DG-Net icon indicating copy to clipboard operation
DG-Net copied to clipboard

multi-gpu training

Open tau-yihouxiang opened this issue 5 years ago • 13 comments

I checked that torch.nn.DataParallel has been used. I wonder why multi-gpu model won't work. Thanks in advance.

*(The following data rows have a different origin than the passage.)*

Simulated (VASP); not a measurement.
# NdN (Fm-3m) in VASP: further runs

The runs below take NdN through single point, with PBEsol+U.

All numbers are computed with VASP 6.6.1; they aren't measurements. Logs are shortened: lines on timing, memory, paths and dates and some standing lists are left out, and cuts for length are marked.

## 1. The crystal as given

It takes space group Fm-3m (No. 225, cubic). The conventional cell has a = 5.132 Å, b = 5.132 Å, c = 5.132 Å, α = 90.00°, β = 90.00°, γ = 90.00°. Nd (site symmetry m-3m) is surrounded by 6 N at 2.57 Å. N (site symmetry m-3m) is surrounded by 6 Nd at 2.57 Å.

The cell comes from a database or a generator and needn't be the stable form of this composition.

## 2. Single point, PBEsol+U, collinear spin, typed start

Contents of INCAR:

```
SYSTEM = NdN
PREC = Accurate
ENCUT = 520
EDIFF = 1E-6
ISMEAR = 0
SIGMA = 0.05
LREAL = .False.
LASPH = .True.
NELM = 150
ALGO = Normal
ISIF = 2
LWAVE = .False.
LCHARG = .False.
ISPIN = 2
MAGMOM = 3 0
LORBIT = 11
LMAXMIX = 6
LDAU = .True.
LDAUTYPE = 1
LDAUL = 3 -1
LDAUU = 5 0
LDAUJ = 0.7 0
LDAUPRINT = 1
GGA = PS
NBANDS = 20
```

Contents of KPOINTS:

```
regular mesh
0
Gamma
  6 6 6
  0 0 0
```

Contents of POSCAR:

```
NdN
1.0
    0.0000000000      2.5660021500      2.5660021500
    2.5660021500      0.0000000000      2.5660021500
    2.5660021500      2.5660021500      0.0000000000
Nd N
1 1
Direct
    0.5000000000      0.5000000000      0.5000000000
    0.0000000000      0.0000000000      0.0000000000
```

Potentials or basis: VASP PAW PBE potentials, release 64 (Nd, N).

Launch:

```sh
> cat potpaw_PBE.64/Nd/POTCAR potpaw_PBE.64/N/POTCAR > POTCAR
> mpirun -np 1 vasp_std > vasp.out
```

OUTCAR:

tau-yihouxiang avatar Jul 11 '19 01:07 tau-yihouxiang

trainer is a high-level container. We need to specify the leaf models in trainer.

if num_gpu>1:
    #trainer.teacher_model = torch.nn.DataParallel(trainer.teacher_model, gpu_ids)
    trainer.id_a = torch.nn.DataParallel(trainer.id_a, gpu_ids)
    trainer.gen_a.enc_content = torch.nn.DataParallel(trainer.gen_a.enc_content, gpu_ids)
    trainer.gen_a.mlp_w1 = torch.nn.DataParallel(trainer.gen_a.mlp_w1, gpu_ids)
    trainer.gen_a.mlp_w2 = torch.nn.DataParallel(trainer.gen_a.mlp_w2, gpu_ids)
    trainer.gen_a.mlp_w3 = torch.nn.DataParallel(trainer.gen_a.mlp_w3, gpu_ids)
    trainer.gen_a.mlp_w4 = torch.nn.DataParallel(trainer.gen_a.mlp_w4, gpu_ids)
    trainer.gen_a.mlp_b1 = torch.nn.DataParallel(trainer.gen_a.mlp_b1, gpu_ids)
    trainer.gen_a.mlp_b2 = torch.nn.DataParallel(trainer.gen_a.mlp_b2, gpu_ids)
    trainer.gen_a.mlp_b3 = torch.nn.DataParallel(trainer.gen_a.mlp_b3, gpu_ids)
    trainer.gen_a.mlp_b4 = torch.nn.DataParallel(trainer.gen_a.mlp_b4, gpu_ids)
    for dis_model in trainer.dis_a.cnns:
        dis_model = torch.nn.DataParallel(dis_model, gpu_ids)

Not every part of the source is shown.